2 June 2005 Edition
Catholics still twice as likely to be unemployed
In the Six Counties, Catholic women are three-and-a-half times more likely to be unemployed than their Protestant counterparts, while Catholics in general, remain twice as likely to be unemployed. These shocking statistics have been drawn from the British Government's latest Labour Force Survey report. The report was released this week by the government's own Statistics and Research agency and was prepared by Oxford University professor Michael Noble.
The facts expose the failure of decades of fair employment legislation and promises by the British Government to tackle inequality and deprivation in the Six Counties. Despite the introduction of successive fair employment laws, introduced in 1976, 1989, 1991 and 1998, the unemployment differential between Catholics and Protestants has remained virtually the same.
For over three decades, the unemployment differential has been viewed as a measure of inequality in the Six Counties by exposing the operation of sectarian discrimination in employment. Commenting on the report Sinn Féin's Caitríona Ruane said the new figures show the failure of the British Government to eradicate deprivation and inequality.
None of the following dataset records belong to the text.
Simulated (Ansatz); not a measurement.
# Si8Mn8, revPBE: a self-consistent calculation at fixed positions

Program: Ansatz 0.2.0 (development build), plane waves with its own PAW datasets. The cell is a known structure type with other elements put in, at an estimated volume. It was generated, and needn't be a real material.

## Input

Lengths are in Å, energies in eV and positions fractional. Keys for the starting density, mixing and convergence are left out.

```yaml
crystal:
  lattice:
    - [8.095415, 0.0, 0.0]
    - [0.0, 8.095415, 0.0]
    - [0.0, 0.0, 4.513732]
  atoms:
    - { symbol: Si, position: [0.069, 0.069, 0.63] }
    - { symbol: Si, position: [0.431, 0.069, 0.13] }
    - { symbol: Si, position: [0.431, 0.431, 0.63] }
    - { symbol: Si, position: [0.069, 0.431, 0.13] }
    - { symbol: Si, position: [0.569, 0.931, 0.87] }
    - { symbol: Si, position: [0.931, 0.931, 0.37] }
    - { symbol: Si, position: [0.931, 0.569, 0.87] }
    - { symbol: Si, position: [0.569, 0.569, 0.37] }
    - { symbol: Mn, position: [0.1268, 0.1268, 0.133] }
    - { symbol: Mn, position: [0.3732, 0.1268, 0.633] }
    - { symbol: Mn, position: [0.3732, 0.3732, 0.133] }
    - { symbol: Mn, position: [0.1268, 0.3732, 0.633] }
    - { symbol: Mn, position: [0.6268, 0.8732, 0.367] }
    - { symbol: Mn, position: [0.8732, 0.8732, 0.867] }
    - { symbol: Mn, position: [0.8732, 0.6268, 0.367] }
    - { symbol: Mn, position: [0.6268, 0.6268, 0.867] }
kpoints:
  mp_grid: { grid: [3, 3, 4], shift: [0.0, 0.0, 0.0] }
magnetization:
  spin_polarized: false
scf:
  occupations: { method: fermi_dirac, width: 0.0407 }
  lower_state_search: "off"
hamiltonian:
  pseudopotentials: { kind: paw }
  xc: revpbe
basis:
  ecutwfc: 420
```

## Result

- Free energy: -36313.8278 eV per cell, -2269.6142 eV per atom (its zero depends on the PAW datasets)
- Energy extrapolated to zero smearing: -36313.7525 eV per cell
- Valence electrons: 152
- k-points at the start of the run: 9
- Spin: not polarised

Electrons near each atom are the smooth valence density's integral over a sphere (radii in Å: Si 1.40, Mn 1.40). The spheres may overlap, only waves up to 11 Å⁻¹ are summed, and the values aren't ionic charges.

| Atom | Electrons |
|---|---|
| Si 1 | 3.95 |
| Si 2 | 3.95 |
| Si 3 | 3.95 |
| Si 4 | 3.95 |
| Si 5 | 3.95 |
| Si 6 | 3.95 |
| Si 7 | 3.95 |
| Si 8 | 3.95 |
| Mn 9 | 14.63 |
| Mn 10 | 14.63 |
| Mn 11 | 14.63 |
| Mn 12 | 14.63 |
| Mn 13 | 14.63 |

"This report shows that, despite statutory commitments contained in the Good Friday Agreement to tackle social, economic and cultural deprivation and poverty, little has changed in terms of where the concentrations of multiple disadvantage remain in the North," said Ruane.
According to Noble, West Belfast has the highest proportion of people living in deprivation of any parliamentary constituency in the North. Other areas suffering from the high levels of deprivation are also predominantly nationalist and include North Belfast, Foyle and West Tyrone.
In sharp contrast, prosperous areas are predominantly unionist and include North Down, Strangford, Lagan Valley and South Antrim. These areas have the lowest proportion of people living in deprivation.
The most deprived electoral wards are all within West Belfast and include, Whiterock, Shankill and Falls. In Derry, Creggan Central and Brandywell are also highlighted as suffering high levels of deprivation.
Noble uses a range of separate indicators within seven categories, including income, employment, health and disability, education and training, services, environment and crime.
"West and North Belfast, Derry city, Craigavon and west of the Bann continue to be the most deprived parts of the Six Counties," said Ruane. "It is no surprise that these areas are by and large nationalist areas.
"These figures clearly show the serious divergence that exists between policy and achieving equality. In the negotiations prior to Christmas, Sinn Féin sought to reach agreement on a new peace dividend to specifically support such action," said Ruane.
"Sinn Féin will be challenging direct rule ministers and calling on them to address the failure to effectively implement policy to target and eradicate disadvantage, discrimination and poverty."
The figures were released ahead of a major conference on equality that took place in Belfast this week. The conference was addressed by Alan Hevesi, the financial controller for New York state. Hevesi is well known as a campaigner for fair employment in the north of Ireland and a longtime supporter of the MacBride Principles.